Oireachtas Joint and Select Committees

Thursday, 27 November 2014

Joint Oireachtas Committee on Finance, Public Expenditure and Reform

Mortgage Insurance Schemes: Discussion

10:00 am

Mr. Angel Mas:

I thank the Chairman for the invitation to appear before the committee to discuss the role that mortgage insurance can play in Ireland. Genworth Financial is the only global leader in the provision of MI for residential mortgages with a market presence in 15 countries. Our global reach across a range of jurisdictions and over a number of different housing cycles gives us a particular insight into how MI can operate under different conditions. Genworth Financial has a substantial presence in Ireland.

Last Monday, the Taoiseach opened our new international business centre in Shannon, where over 400 colleagues service Genworth's Irish and international operations.

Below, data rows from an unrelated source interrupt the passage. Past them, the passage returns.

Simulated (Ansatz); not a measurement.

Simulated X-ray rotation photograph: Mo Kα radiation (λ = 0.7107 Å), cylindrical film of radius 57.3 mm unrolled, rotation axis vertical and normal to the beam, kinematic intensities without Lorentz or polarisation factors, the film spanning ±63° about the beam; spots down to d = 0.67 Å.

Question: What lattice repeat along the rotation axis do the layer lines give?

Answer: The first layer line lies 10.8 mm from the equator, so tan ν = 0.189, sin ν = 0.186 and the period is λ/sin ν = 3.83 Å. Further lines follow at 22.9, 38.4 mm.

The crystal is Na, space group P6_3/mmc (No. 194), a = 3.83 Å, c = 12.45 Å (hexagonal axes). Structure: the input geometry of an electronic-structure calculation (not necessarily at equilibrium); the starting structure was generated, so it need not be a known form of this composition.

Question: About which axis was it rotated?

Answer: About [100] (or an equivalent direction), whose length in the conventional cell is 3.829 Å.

We have provided MI to lenders for more than 70,000 borrowers in Ireland since early 2000. We have first-hand experience of operating in Ireland. The current focus on MI in Ireland directly arises from the recent consultation process with the Central Bank, which proposes to introduce certain caps for mortgages. There is much in the Central Bank consultation with which we agree. It is important that there is proper supervision on the granting of new mortgages, particularly for high loan to value, LTV, mortgages. While the Central Bank proposals on LTV restrictions have been welcomed, there is concern that the proposed measures will have unintended consequences. In particular, there is fear that new measures will deprive creditworthy purchasers of the capacity to buy their first home. This could arise as a result of the inability of a purchaser to raise a 20% deposit, or as a consequence of the cap imposed on the number of high LTV mortgages that a bank can provide. Once the 15% quota of mortgage allocations is used up, no more high LTV mortgages can be provided, regardless of the creditworthiness of the potential homeowner. Given that high LTV represented approximately 50% of the mortgage market last year, a significant number of consumers will be excluded from the market and forced to wait an additional three to five years before becoming homeowners, if they are ever able to. MI has an important role to play in facilitating prudent and sustainable regulation, while still facilitating home ownership for creditworthy first time buyers.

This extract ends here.